In my early 20s I carried a similar conviction, a faith in the hard truth of inherently soft things. It manifested itself in my ranking of art, in my narrow political certainties, and especially, most damningly, in love. Whether coaxing crushes into relationships by way of grand gestures or crafting impassioned arguments to save ones that had already ended, I behaved as if the gap between outside and inside hinged only on myself. On my ability to make others see things as I saw them. As if the tiny carbon copy of other people I carried in my head comprised the whole of their identity: living concepts I could interrogate, plug in to philosophic formulas and output unassailable proofs. If I had earnestly introspected and concluded that we were meant to be together, cinematic logic compelled me to fight for it. The alternative was to lose something once-in-a-lifetime, something about which I had been certain.

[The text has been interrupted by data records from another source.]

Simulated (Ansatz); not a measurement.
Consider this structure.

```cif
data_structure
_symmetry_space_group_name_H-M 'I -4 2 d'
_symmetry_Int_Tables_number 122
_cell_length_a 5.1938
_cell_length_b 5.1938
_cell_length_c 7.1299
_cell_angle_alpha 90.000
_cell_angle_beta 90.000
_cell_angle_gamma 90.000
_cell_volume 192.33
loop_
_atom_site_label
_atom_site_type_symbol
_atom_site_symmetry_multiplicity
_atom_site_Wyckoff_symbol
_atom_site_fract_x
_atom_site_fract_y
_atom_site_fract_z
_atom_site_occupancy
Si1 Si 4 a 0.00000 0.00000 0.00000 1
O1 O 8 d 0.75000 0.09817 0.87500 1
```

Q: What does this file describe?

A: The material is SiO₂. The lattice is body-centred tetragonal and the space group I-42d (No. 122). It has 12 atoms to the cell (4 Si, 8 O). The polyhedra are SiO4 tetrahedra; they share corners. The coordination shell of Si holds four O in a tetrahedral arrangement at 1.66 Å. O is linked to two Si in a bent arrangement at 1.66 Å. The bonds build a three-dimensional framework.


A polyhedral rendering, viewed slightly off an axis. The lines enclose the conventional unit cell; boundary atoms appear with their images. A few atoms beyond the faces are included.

Past Lives Eternal Sunshine of the Spotless Mind

Hae-Sung is making his own grand gesture of sorts in the third act of Past Lives: a last-ditch effort to right what the universe has wronged. He has loved the carbon copy of Nora that lives in his head for some 24 years, been certain that she was “the one,” and the audience is given every reason to agree with his assessment. After all, he and Nora share a wordless connection, a history, a culture. We open with them together in her childhood memory, that malleable place where Joel could only project Clementine retroactively. They recur in each other’s stories, and when they intersect they literally converse in the language of her dreams. “Childhood sweethearts who reconnect twenty years later and realize they were meant for each other”—it’s a narrative Hae-Sung himself might have drafted in the artistic third person. He may not quite know what he’s hoping to accomplish as he boards that 14-hour flight to JFK, but the impulse that carries him is all too familiar: a relentless conviction of the heart.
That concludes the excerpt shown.